Saturday, February 28, 2009

A Money Grab, A Censorship Or Both?

Yes, I'm talking about the recent initiatives by the "cultural" groups (such as ACTRA) and the CRTC to regulate the content which is being posted on internet. For now they say, all they want is a levy to be imposed on the ISPs so that they could make access to Canadian content online a little easier. So far, they claim, we shouldn't worry about censorship.
While the call "doesn't mean the CRTC should regulate videos of kids or singing dogs on YouTube," said actor Colin Mochrie, inaction could mean "our stories will get lost and our culture will drown in a sea of non-Canadian content."
Hmm... Has this guy ever heard of Google? Could someone please show him the option which allows users to search only pages from Canada? It's right there, under the search bar! All you need to do is to check that small radio button - and you'll get Canadian content, plenty of Canadian content and nothing but Canadian content. So why would they need the CRTC to intervene?

They want to persuade us that all they want is this is all about money and about paying the artists and the producers their "fair share". So they propose a special levy on the ISPs, one that will be passed to the consumers driving the price of a high speed connection from $47.95 to something like $59.95; one that is going to offer nothing in return except a cheerfully decorated website featuring TV shows I never watch and songs I never listen to for a price I'd never consider paying. So, even if they are going to stop there, even if this money grab is truly all they want - still we shouldn't allow it.

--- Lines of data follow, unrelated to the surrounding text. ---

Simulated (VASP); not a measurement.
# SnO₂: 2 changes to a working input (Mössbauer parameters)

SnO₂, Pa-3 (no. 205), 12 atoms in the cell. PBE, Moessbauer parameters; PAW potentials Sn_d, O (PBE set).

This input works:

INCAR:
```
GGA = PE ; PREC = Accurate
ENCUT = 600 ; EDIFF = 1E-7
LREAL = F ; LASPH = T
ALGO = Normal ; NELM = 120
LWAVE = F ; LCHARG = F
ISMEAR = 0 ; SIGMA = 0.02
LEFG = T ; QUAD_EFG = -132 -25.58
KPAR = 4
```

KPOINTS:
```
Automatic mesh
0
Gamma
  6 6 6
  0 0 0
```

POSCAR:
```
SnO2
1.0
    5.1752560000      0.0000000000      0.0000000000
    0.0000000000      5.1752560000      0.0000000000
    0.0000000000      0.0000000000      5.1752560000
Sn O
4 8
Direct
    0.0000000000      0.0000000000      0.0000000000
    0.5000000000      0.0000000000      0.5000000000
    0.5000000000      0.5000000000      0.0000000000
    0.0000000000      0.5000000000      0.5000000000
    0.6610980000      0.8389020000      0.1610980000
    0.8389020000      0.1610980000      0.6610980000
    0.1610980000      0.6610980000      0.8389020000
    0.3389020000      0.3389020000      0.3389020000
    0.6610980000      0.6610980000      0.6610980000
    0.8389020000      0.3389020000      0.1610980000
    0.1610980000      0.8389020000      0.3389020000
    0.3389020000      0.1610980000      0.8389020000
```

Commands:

But it doesn't look like they're going to stop there. Here's how Colin Mochrie pictures a perfect world in which the "old media" would become competitive again:
First, those who are streaming live programs from Canada, through the Internet or to mobile receiving devices, must be licensed and subject to rules equivalent to conventional TV broadcasters.

Second, those who are using new media to make programs available from Canada for viewing at a time and place chosen by the viewer must be licensed and subject to regulations equivalent to other "on-demand" programming undertakings.
Here you have it. Licensing. But why should we even bother licensing internet broadcasters? Are we running out of web hosting space? Of course not; as Colin Mochrie himself admits, the space for content is practically endless. So what other purpose could there be beside censorship?

After all we already know what the CRTC priorities are: a porn channel is in, a Christian channel with 10 times as many signatures is out. So, even if they allow individual blogs to continue (for a while), a streaming media portal like The Miracle Channel will have to apply for a license. Which will most likely be denied on the grounds that The Miracle Channel is not "inclusive" enough or for some other similar reason.

If the ACTRA and the CRTC have it their way, every independent media portal will eventually be forced to choose between compromising their identity to provide "fair", "balanced" and "inclusive" coverage - or forfeiting its right to broadcast altogether. In other words, it will be a choice between censorship and self-censorship. A choice nobody should be forced to make in a democratic country.